The VM will definitely do this, based on some internal, machine-dependent threshold.  However, because the semantics of values is different from references, the user should still pick the right tool, or might face performance consequences.  If I have an XY point, and I want to vary the X component and not the Y, I might well be happy to do:

    Point p = …
    Point q = p.withX(0)

With small values, this will all stay in registers, it’ll be fast, everything will be fine.  But if I have boxed my values onto the heap, mutation (unless I can prove non-aliasing) I will have to allocate a new object for the new Point.  If I plan to do something “mutation happy”, I’m probably better off with a real object that supports mutation, even though I can model it as a value.  

> 
> Re: "Cloning a value type does not strictly make sense," well, technically when a value includes fields of Cloneable reference types, you might want a deep-clone of that. However I lean toward thinking this is too weird to bother supporting. Users should really be dissuaded from including references to mutable types in their value definition in the first place.

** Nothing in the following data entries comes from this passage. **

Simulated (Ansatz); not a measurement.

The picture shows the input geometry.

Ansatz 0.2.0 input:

Agree on clone() — best to let it rot, it’s halfway there already.  But here’s a value type I could imagine writing all the time:

    value class Cursor<T> { 
        private T[] array;
        private int offset;
    }

I can use a Cursor as a garbage-free Iterator.  But it refers into mutable objects (here, an array.)  (But note that the fields are private.)  I think the logical definition of equality here is “do they point at the same array, and at the same location.”  

> 
> Which actually raises another issue. If my value type has no way to include an int[] unmodifiably, that would be extremely sad, right?

Array mutability is a persistent thorn in our side.  We’re investigating an idea called /frozen arrays/ which will allow an array to be marked readonly (and, if not aliased, efficiently so.)  Which we’d love to backlit onto varargs….

> 
> Going to stop there for now!
> 

Keep ‘em coming!